Viktor Orban’s thumping victory earlier this month gave his Fidesz party two-thirds of seats in the country’s parliament.

But his right-wing political movement earned just under half of votes cast in the April 8 poll.

That means there is an 18% gap between the proportion of votes won and the share of parliamentary seats given.

Lithuania came second in our study, while Poland, Greece and Latvia also had gaps of more than 10%.

The Netherlands, Germany, Denmark and Malta had the closest alignment in the bloc between share of votes and seats.

Most of the EU uses proportional representation (PR), which awards seats according to what proportion of the vote each party won.

Each country’s fairness of election was measured by looking at the deviation from proportionality.

France and the UK use variations of the first-past-the-post system (FPTP), with the former doing it over two rounds if no-one gets a majority first time around.

The two countries at the top of our analysis — Hungary and Lithuania — both have a mixture of PR and FPTP

Orban and his Fidesz party introduced this hybrid system after reform ahead of Hungary’s previous election in 2014.

The changes included reducing the number of parliamentary seats from 386 to 199, which experts say has widened the gap between the ruling party and the opposition.

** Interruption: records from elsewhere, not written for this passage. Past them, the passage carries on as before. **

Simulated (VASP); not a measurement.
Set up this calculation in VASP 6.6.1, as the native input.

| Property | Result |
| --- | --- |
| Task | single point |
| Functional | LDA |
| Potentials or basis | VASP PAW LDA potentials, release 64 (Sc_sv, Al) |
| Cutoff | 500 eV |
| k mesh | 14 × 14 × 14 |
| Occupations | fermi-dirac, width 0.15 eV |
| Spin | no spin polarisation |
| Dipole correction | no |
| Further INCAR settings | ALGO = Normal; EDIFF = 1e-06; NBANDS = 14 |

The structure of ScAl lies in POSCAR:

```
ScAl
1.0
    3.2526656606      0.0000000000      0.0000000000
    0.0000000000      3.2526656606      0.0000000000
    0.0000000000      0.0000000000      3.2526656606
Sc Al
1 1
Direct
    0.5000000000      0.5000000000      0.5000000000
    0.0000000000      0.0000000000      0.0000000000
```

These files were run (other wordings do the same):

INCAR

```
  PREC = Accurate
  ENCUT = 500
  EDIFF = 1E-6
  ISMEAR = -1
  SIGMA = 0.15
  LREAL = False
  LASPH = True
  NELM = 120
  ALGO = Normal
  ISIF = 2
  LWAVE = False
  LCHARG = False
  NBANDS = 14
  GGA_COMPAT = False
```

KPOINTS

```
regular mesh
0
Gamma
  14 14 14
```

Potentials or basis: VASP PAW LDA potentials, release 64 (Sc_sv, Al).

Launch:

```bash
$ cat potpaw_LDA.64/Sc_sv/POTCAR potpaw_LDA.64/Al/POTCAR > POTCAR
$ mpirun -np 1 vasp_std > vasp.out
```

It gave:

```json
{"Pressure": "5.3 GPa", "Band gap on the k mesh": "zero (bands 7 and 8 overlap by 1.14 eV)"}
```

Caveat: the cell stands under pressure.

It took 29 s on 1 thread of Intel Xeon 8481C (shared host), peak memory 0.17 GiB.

It comes after tens of thousands of Hungarians protested in Budapest at the weekend over Orban’s election victory.

They are upset his campaign allegedly concentrated too much on “hate” and say the electoral system in Hungary is unfair.

In their Facebook post, the rally’s organisers said: “Fidesz’s election system and the government’s hate campaign have pushed the majority into a one-third (parliamentary) minority.”

In the election campaign Orban projected himself as the defender of Hungary’s Christian culture against Muslim migration into Europe, an image which resonated with millions of voters, especially in rural areas.

But the opposition’s poor showing was at least partly of its own making as rival candidates split the anti-government vote in five districts in Budapest, where preliminary results showed a slim Fidesz victory.